This leaves the oil companies either developing the next source of energy or all but ceasing to exist. Five billion dollars in research and development may sound like a huge amount of money, but considering their alternatives, I don't see BP, Exxon/Mobil or Standard Oil as really having much of a choice. Without the need to refine oil into fuel, there is not much need for all the oil companies, except to provide the source of plastics and other petrochemical products, which won't do much for their bottom lines.

So, I say that we shouldn't be too concerned about the current oil company profits. They should enjoy the market they have while it still exists, because it won't be too long before they are selling off their assets to try to make payroll, unless they develop the next phase of powering the American Industrial Machine.

2006-04-22

Plumbing

So, the CIA has fired Mary McCarthy for leaking information about the "secret CIA prisons" in Europe. This is a bit confusing to me, becaue just a couple of days ago I heard that the EU had found that there was no substantial evidence that these secret prisons exist. If these prisons don't exist, then what information did McCarthy reveal that led to the firing? I can only surmise that the EU roport is wrong, and that the "secret prisons" were (or might still be) just a well hidden secret. Besides, I think that the EU report was just about the program being conducted in member countries. I don't know whether it also covered non-EU countries in Eastern Europe.

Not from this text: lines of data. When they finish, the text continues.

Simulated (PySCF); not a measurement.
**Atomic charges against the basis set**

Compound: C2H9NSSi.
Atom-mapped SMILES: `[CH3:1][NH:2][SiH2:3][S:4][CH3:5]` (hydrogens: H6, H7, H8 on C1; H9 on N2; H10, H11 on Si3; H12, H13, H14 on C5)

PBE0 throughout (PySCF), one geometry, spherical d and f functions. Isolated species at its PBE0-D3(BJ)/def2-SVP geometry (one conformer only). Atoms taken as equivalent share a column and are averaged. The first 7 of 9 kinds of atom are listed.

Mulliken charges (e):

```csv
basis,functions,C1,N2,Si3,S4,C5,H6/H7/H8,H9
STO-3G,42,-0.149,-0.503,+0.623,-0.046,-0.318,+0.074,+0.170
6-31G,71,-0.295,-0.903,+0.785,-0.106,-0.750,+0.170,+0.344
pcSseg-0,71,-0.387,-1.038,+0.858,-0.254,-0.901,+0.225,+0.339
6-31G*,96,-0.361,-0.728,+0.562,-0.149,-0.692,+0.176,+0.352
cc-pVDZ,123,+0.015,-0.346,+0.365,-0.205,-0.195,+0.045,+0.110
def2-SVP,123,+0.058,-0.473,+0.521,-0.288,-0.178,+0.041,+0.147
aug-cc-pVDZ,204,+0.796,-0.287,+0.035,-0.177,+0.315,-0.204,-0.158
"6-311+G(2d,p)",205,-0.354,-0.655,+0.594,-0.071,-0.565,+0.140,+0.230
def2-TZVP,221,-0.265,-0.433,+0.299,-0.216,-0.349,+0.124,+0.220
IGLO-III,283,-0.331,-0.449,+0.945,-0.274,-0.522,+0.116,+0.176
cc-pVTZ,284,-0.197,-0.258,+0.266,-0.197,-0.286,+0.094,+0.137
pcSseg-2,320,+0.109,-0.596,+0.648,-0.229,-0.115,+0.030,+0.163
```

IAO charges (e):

I really don't care either way. If you take terrorists alive, you have to keep them somewhere, so it may as well be on foriegn soil as domestic, if the host country gives permission, and it really makes very little sense to advertise the capture of possible intelligence sources. Better for the enemy to think that the disappearence of one of their agents means that said agent is dead rather than giving away all of their secrets. And still better to have the facility controlled by an agency of the United States, where we can be reasonably assured that the inmates are at least moderately well taken care of than they be victims of that Clinton administration invention, the practice of rendition.

Should McCarthy have been fired? If she did give away information about secret holding areas, yes, though from news reports it seems that she has admitted that she has done so. She gave away information to the enemy about our tactics that obviously would hurt our ability to use the prisoners as intelligence sources, and also hurt our relationships with some countries that had been helping in the War on Terror. Should she be tried for her the crimes? I qould have to give a qualified yes to that question. She should only be prosecuted if it can be done in such a way that other classified information is not made public as a result. If the prosecutors need to reveal too much to get a conviction, then I would argue that it would be the lesser of two evils to let her get away with her alleged crimes than to put the public at risk by revealing our tactics.

2006-01-22

NSA Wiretapping

Question- Does anybody really think that our spy agencies require warrants to eavesdrop on foriegn nationals in their home countries?

If there is a warrant to tap a phone line, does the agency doing the wiretapping need another warrant to authorize listening in on the other party to those conversations?

The answer to both of those questions is no.

Since there is no necessity to obtain a warrant on foriegn calls, and no necessity to obtain a warrant on second parties to authorized eavesdropping operations, it is pretty clear that there is nothing wrong with the NSA wiretapping operations that are ongoing. Not only is this policy fully within the framework of the Constitution, it is all but mandated in the President's oath of office. The Democrats need to get off their hatred of everything this administration does and get their priorities in order.

The ACLU has brought a lawsuit against the government for this operation, hoping to stop it immediately. This is not just misguided, but genuinely evil. If they are successful, I know squarely where to place the blame for the next terrorist attack on American soil.